Sunday, December 02, 2012

WCIT 2012: Observations and Lessons


With the opening of WCIT 2012 today, presumably the U.S. delegation (and interested U.S. parties) are safely ensconced in Dubai and ready for action. Readers of this space know that WCIT is the acronym for the World Conference on International Communications convened by the International Telecommunications Union, an organization with 193 member countries established under the auspices of the United Nations. 
In the past couple of weeks, much has been written about the possible perils to the Internet posed by proposals put forward by some countries. These perils include proposed changes to the Internet's prevailing mode of governance, along with forced changes to its existing technical operations and economic arrangements. And they include proposed changes that would diminish the Internet's utility as a platform for the free exchange of information. Because the potential threats are real, and because some proposals, if adopted, would fundamentally alter the character and working of the Internet, it is understandable that alarm bells have been ringing. 
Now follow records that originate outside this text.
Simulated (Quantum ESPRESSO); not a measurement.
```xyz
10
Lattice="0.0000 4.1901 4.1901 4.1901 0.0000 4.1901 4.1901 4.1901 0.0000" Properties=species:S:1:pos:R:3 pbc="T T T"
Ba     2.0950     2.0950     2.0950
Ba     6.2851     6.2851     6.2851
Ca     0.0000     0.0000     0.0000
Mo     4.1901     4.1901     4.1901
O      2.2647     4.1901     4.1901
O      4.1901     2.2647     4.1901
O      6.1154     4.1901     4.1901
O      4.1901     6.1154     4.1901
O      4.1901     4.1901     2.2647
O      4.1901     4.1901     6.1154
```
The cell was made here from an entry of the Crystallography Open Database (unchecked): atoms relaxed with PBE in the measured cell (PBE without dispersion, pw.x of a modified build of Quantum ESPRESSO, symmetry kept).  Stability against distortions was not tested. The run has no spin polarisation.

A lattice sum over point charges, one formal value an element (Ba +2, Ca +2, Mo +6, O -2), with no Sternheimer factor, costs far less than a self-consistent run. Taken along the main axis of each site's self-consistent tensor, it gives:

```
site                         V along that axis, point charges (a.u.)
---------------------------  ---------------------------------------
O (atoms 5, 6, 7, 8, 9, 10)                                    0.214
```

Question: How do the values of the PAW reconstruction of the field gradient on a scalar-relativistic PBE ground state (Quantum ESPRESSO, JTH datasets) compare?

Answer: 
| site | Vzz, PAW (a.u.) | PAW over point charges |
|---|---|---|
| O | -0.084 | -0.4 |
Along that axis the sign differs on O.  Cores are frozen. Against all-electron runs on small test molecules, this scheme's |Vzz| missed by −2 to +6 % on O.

Indeed, the Free State Foundation held a seminar at the National Press Club back on May 30 to address the potential adverse impacts from the WCIT 2012 conference. We were pleased to have FCC Commissioner Robert McDowell and Richard Beaird, Senior Deputy United States Coordinator for International Communications and Information Policy at the Department of State, as speakers, along with other notables. We also were pleased that C-SPAN appreciated that the seminar was important enough to be broadcast live. You can find the C-SPAN video here. And a complete transcript of the proceedings is here
I don't want to repeat at any length the various points made by many of my think tank colleagues and others over the past few weeks, but rather offer a few observations to highlight certain points, especially points that translate into lessons that ought to be instructive going forward. 
First, having in mind the various proposals that have raised concerns – ranging from proposals to amend the ITU international telecommunications regulations to give sanction to outright government censorship of free expression on the Net to others that would sanction new forms of economic and/or technical Internet regulation, it is important not to lose sight of this central point: What is at stake is the continued existence of the current bottoms-up, privatized, multi-stakeholder Internet governance model as opposed to one featuring top-down government controls. In this regard, recall that the proposals to be offered at the WCIT are to amend the "international telecommunications regulations" adopted in1988 when generally monopolistic telecommunications services were offered, at least in most countries around the world, under stringent regulatory controls. 
Second, FCC Commissioner Robert McDowell, who more than anyone else early on sounded alarms concerning the potential for WCIT mischief, points out, correctly, that proposals in international forums to abandon the current multi-stakeholder Internet governance model are likely to be ongoing. So, when the U.S. delegation heads home after Dubai, hopefully with a successful result, there will be no reason to celebrate any "final victories." Continued vigilance will be required.  
Third, the broad bipartisan support for the U.S. position opposing proposals inconsistent with the current privatized, multi-stakeholder model has been commendable – not only commendable, but important in strengthening the United States' bargaining position. All FCC commissioners, regardless of party, oppose changes to the ITU regulations that would sanction increased government control of the Internet. Both the House of Representatives and a Senate panel unanimously adopted resolutions expressing support for maintaining the current governance model and urging a hands-off ITU regulatory policy. 
In today's dynamic, competitive communications marketplace, this broad bipartisan support opposing WCIT-sanctioned control of Internet providers ought to translate into a shared commitment by our U.S. policymakers that, absent market failure and demonstrable consumer harm, Internet providers should not be subject to government-imposed common carrier-like regulations. This means they should not be subject to FCC net neutrality mandates that resemble legacy regulations applied to last century's common carriers a la the ITU's international telecommunications regulations. It was the Clinton Administration that forcefully articulated this deregulatory position in a White Paper as the Internet developed in the 1990s, and it deserves much credit for doing so. If the U.S. is going to lead the fight for a deregulatory Internet governance model around the world, it should make sure it leads by example here at home. 
I have no doubt that the U.S. delegation in Dubai will work hard to preserve the privatized, multi-stakeholder Internet governance model by opposing changes to the ITU telecommunications regulations that would give international sanction to top-down government control of the Internet or that would give official sanction to government censorship of free expression. 
We should commit to working equally hard here at home to do the same.